Still going strong, Oranje is a premier inland navigation insurance company expanding into the pleasure craft and charter fleet market. This includes the well-known Dutch houseboats! (Traditional insurance contracts are offered as well.)
The company site shows on its logo a long penant. (This version
does not show the green stripe slightly smaller than the orange ones, as
seems to be the case
with the flag.)
Jan Mertens, 13 May 2006
Following Jan Mertens' report about a flag on Ebay I have sighted the
flag of that insurance company several times on ships in the Kostverlorenvaart
near my home in Amsterdam. Today I saw it once more on a touring ship for
elderly people, the "Vita-Pugna" based in Gennep in north Limburg. On the
stem the ship had a small penant, nearly identical to the flag of Oranje
Verzekeringen, except that the green stripe was tapering, and the "O" a
bit rectangular.
Jarig Bakker, 23 May 2006
While I was on Lundy, I took a photograph of a painting which hangs
in the vestibule of the Church. The photo didn't come out, unfortunately,
but it commemorates a Dutch coaster, the M.V. Atlas, of Groningen, and
her 2nd engineer, Fokko Smit, who lost his life when the ship was wrecked
on one of Lundy's notorious rocks during the second world war, in 1942.
The painting showed the vessel flying the Dutch national flag (not
an ensign) at the stern, and further forward (not at the bow) she is flying
a flag which I didn't recognise and cannot find on FOTW-ws. It is an orange
field with the Dutch national flag in the canton and a 3-digit number (the
ship's registration?) in white on the field.
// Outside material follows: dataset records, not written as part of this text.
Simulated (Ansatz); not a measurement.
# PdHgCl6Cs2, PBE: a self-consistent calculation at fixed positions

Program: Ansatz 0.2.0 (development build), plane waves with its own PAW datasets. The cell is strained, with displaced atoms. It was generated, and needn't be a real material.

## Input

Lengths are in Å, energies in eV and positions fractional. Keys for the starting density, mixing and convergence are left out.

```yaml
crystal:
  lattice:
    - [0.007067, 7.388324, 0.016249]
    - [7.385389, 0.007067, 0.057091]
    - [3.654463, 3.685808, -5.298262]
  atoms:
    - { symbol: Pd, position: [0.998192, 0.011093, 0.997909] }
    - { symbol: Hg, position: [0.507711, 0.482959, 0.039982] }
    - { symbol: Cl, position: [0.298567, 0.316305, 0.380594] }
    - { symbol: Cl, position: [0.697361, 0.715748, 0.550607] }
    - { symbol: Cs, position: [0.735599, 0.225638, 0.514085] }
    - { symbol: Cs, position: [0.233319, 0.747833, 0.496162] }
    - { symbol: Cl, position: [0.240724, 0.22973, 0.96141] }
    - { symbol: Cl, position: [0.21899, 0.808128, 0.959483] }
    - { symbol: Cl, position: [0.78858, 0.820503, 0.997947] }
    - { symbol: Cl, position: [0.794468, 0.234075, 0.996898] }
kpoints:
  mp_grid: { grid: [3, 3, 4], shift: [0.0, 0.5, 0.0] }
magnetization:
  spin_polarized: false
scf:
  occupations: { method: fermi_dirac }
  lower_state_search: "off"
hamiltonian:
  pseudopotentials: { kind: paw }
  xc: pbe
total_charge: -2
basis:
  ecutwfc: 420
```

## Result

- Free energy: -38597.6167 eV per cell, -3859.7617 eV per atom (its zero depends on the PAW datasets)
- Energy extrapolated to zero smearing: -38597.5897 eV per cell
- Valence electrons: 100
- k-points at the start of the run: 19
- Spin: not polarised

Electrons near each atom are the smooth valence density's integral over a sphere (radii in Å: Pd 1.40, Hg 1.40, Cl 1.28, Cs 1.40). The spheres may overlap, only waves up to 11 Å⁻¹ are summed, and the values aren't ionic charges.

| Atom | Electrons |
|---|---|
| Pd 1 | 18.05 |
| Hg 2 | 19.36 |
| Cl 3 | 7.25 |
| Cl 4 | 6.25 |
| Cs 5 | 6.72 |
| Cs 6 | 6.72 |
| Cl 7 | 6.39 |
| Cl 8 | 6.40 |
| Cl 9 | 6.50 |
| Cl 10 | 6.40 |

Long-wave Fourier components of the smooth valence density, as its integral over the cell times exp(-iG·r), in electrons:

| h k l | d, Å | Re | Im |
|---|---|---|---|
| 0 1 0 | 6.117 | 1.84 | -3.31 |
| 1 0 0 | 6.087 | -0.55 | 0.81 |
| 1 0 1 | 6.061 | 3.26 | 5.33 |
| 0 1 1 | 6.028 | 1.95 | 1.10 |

The same flag, with no number, also appears above the inscription which
forms part of the painting, where it is shown crossed with the Dutch national
flag against an anchor.
André Coutanche, 17 Apr 2002
Just a guess: possibly a houseflag. Several Dutch shipping companies
had tricolors in the canton, some RWB, like the HSM,
Hollandsche Stoomboot Maatschappij, which had a white field with red capitals
HSM. In Groningen were very small companies, sometimes owning only one
coaster, and I suppose it will be hard to find the company. Which digits
are written on the field?
Jarig Bakker, 17 Apr 2002
This sounds like the flag of a Seaman's College (Zeemanscollege).
Several of them have a Dutch canton. The number would be the captain's
memberschip number.
But I don't know which one this would be. If the ship is from Groningen
one would expect a member of De Groninger Eendracht,
but then the flag would have been white, and the number would have been
preceded with "Gr". Of course, by 1949 the captain could well have been
from a town different from the ships home port.
Peter Hans van den Muijzenberg, 17 Apr 2002
I can say that the inscription says:
'In memory of Fokko Smit 2nd Engineer
and the crew of MV Atlas of Groningen
wrecked near the Shutter during the night of Octr 9/10 1942.
"The Sea is His and He made it".'
[The Shutter is a rock].
I didn't write down the number on the flag (assuming that I would have
it on the photo), but I am 99% certain that it consisted just of three
digits and no letters.
André Coutanche, 17 Apr 2002
The painting showed the vessel flying a flag - an orange field with
the Dutch national flag in the canton and a 3-digit number (the ship's
registration?) in white on the field.
The same flag, with no number, also appears above the inscription which
forms part of the painting, where it is shown crossed with the Dutch national
flag against an anchor.
I started doubting that it would be a Seaman's College, and started
thinking it might instead be a Compact, what we'd now call a mutual ships
insurance. But as it happens I never got around looking for the obvious.
So it is that, while I was off-list, without the connection being not(ic)ed,
Jan Mertens contributed the story of Oranje Verzekeringen (Orange Insurances).
Completely ignorant of this, around the same time, I was looking up some
insurance-data and noticed the very obvious answer: An insurance company
called "Oranje" (Orange).
I noticed that Oranje Verzekeringen might well have used an Orange flag with a Dutch canton. When I contacted them, and explained about the Lundy painting, they confirmed they had previously used such a flag. But they wrote they didn't have any knowledge of the painting, and that they no longer kept archives from that time. However, only a few days later, they contacted me again to inform me they had been in touch with the depot where their archive had been entered, and had been able to confirm that M.V. Atlas had indeed been insured by Oranje at that time.
This also settles the question I left open in the introduction of the
Zeemanscolleges: The Lundy painting of M.V.
Atlas demonstrates the existence of numbered member flags for at least
Oranje Verzekeringen.
Peter Hans van den Muijzenberg, 28 Jun 2008
Since I made the original report - six years ago - I have been back
to Lundy many times, and I have tried to take a better photograph of the
painting. At last, two years ago, I was there in the company of a competent
photographer as part of a week to celebrate the sixtieth anniversary of
the Lundy Field Society (LFS). At my request he took some decent photos
of the painting, though I didn't get around to sending them to the List.
I have now uploaded to the NL files section three photos showing the
picture and the relevant details (the pictures are taken at an angle to
prevent the surface reflecting back the flash which is necessary in the
dark entrance lobby to the church on Lundy).
I will report your research to colleagues in the LFS and it may then
be published as a note in our Newsletter.
André Coutanche, 28 Jun 2008
Note: see also Dutch Unidentified Flags or
Ensigns.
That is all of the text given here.